The cost blowout is the largest in the federal budget and only comparable with the NDIS, according to Eslake, who has been a frequent critic of the WA arrangement.
Eslake said Albanese's big win meant he did not require a group of seats in any one state to remain in power.
'This government didn't introduce the worst public policy decision of the 21st century. But they extended it, and they defended it. And if they are serious, then they have a chance to end it,' Eslake said.
'Given that Anthony Albanese and Jim Chalmers profess to believe in equality and in sound financial management, how can they sleep at night knowing they are giving the richest state in the country $8 billion more than it needs while simultaneously saying they can't afford to increase the JobSeeker allowance?'
In 2016, under pressure from the politically influential WA government, Morrison came up with a plan under which no state's GST share could fall below 75 cents for every dollar of the tax raised within its jurisdiction.
This was designed to offset WA's frustration that it had fallen to a much lower share than 75 per cent because the GST formula punished WA for its ability to raise billions in mining royalties.
The top-up was initially forecast to cost $2.3 billion over four years, but, combined with another policy to make sure no other states were worse off, the total package of changes combined to push the expected cost of Morrison's original plans to $60 billion by the end of the decade.

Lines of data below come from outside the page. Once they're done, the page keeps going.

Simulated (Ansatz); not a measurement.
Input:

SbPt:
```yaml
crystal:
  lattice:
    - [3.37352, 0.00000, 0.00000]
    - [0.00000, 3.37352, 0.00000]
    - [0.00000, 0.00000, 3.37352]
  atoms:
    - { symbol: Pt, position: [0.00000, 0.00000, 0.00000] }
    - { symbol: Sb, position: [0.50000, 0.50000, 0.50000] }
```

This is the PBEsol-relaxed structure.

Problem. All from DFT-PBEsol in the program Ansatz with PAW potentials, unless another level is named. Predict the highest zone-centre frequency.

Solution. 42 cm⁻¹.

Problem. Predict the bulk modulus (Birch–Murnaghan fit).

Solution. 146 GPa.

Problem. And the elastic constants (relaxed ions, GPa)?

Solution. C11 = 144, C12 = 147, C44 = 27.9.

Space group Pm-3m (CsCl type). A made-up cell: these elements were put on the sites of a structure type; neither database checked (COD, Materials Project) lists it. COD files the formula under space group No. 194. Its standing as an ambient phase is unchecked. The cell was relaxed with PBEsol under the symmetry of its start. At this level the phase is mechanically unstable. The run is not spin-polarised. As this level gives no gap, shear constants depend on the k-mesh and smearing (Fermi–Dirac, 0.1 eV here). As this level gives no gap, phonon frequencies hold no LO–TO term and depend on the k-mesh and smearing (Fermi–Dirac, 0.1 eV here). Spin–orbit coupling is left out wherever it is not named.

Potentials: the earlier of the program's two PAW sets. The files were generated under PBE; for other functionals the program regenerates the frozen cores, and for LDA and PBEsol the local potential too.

WA's GST share was expected to lift due to a forecast fall in iron ore prices and royalties, but that did not occur, baking in the costs to taxpayers across Australia. Unlike other states struggling to manage budgets, WA is projected to bank cumulative surpluses worth about $20 billion over the eight years to 2026-27.
Richardson said the only way the WA deal would end was if the Coalition agreed not to turn the issue into a political issue to gain votes in the state.
He said Chalmers must give the Productivity Commission an appropriately expansive terms of reference for its review of the GST next year, which he said would inevitably find that the WA deal was the equivalent of the country 'smoking 100 notes'.